Apple is in hot water over its anti-competitive practices, not only in Canada, but also in Taiwan. The main difference between the two cases is that Apple’s anti-competitive practices have been proven in Taiwan, so the world’s most valuable tech company will be fined T$20 million (USD $624,000) the Taiwan court ruled, reports Reuters. However, Apple can still appeal.
While the fine is small, what matters this time is that Apple has been found guilty of such practices, which could affect its reputation. This comes at a time when Apple is the market leader in the country, with a 32% share of the market.
So what happened exactly? Fair Trade Commission (FTC) spokesman Chiu Yung-hi explains to Reuters:
“Apple limited telecoms from setting contract prices for its 4, 4S, 5 and 5S models, which is against the law”, he said. Since the telecoms own the rights to the phones they sell, they can set any price they want, according to the Commission.
Under Taiwanese law, when a vendor transfers the handset to a third party (aka telecom company), it loses the right to influence or set prices.
After looking into the matter, investigators found that beyond influencing the iPhone’s retail price, Apple also “insisted upon approving the telecoms’ iPhone subsidies, price differentials between old and new phone models, and advertising content.”
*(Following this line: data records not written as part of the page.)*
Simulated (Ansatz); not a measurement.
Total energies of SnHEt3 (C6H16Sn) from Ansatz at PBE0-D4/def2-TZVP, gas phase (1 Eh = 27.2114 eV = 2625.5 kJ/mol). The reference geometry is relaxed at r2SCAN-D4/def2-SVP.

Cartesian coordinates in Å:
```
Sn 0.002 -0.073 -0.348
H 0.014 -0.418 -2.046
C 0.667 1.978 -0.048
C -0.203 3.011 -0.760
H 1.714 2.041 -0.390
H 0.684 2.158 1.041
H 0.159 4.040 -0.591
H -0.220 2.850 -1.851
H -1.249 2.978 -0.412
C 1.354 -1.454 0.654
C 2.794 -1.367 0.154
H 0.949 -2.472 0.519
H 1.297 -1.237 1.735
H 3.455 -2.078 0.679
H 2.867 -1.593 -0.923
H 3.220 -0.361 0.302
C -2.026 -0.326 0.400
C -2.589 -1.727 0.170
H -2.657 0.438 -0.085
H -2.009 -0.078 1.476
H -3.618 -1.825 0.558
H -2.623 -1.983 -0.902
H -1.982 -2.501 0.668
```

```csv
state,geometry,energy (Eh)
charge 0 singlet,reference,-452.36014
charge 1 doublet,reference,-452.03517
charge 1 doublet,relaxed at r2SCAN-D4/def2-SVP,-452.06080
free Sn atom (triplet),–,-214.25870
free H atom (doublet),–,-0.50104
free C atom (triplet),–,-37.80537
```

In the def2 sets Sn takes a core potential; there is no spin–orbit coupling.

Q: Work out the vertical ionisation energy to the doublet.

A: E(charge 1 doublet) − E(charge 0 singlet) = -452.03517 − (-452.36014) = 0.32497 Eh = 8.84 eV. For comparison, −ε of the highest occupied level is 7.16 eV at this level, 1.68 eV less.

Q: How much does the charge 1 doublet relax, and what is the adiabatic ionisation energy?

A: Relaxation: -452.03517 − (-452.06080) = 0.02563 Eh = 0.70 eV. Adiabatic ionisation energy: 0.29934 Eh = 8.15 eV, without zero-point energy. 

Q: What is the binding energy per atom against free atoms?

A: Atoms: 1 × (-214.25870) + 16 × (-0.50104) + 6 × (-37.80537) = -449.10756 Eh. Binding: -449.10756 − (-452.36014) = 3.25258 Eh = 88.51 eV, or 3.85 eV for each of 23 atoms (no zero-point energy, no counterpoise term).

Apple still has the right to appeal, so the case is far from closed. Meanwhile, the investigation against Apple Canada is progressing, as the Competition Bureau has asked the incumbents and five other regional carriers to share additional documents that reveal Apple’s business practices.
Now the question: Is it possible for Apple to use similar anti-competitive practices in Canada, since, as the aforementioned case reveals, its business practices involve such moves in Taiwan?